In modern life we have way too many inboxes. Most of them are incoming information flows. Just a few of them we actually own and control.
Two simple examples are email inbox and ideas inbox.
Everyone has email. We definitely need to process and react to incoming emails. Yes, some of them provide information we’ve asked for. But let’s face it most emails are from other people to close their needs or just advertisement junk. Processing emails is always reactive work. Thus it’s a clear example of reactive inbox.
Ideas inbox on the other hand gets new items only when you have an idea and wish to note it down. So it’s under your full control. You own when and what appears in owned inbox.
Owned Inboxes
You put information to owned inbox intentionally. This is your place to keep important things to process them later.
Things appear there as you have an insight, thinking through something, or realize you need to do something. Some items in owned inbox are actionable while others are reference materials.
Actionable items may look as a task (e.g. call mom on Saturday), a project (for example, buy a new desk), or an idea (like try Pomodoro method). It doesn’t matter while they are in inbox. The beauty of inbox concept is having no worries until processing it.
Reference materials also could be very different. Those include documents, notes, excerpts, business cards, quotes, and many more.

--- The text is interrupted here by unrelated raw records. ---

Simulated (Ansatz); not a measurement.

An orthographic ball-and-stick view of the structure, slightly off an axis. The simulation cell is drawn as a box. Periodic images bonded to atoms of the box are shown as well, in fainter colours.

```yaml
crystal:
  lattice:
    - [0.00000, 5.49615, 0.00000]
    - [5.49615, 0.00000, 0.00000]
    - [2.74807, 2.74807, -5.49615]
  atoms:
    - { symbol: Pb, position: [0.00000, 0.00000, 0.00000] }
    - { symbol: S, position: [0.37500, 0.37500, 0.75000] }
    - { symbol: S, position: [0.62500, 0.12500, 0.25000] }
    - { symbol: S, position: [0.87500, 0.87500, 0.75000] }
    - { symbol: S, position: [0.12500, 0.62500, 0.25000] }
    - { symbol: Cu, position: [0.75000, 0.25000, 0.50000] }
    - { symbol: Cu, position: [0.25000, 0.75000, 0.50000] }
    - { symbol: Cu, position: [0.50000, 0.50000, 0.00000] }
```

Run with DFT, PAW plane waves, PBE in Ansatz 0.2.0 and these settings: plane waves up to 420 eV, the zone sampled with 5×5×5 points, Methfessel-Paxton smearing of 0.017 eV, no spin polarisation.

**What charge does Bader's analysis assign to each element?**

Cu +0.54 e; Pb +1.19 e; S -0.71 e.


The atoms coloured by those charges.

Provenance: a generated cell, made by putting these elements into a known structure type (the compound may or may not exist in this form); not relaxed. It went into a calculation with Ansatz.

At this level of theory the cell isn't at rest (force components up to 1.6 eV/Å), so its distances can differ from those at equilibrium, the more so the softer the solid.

What is important is the fact that it’s you put those items into inbox because they are important for you.
Reactive Inboxes
Things appear in such inboxes because others push items into them.
Emails, calendar invites, and direct messages are just a tip of an iceberg. We all know about them and there are plenty of strategies how to deal with them.
Also think about group chats you participate in, apps pushing their news inside apps themselves, or any app with read/unread behavior. They all want you to go through those inboxes. They all want your attention and time while in many cases those inboxes give you no value at all.
Be careful with reactive inboxes. The best strategy I have is to minimize and ignore. Minimize the number of such inboxes. Ignore whenever possible.
I encourage you to review your inboxes, identify owned and reactive ones, double check if you actually need all of them, and prioritize processing owned inboxes way over reactive inboxes.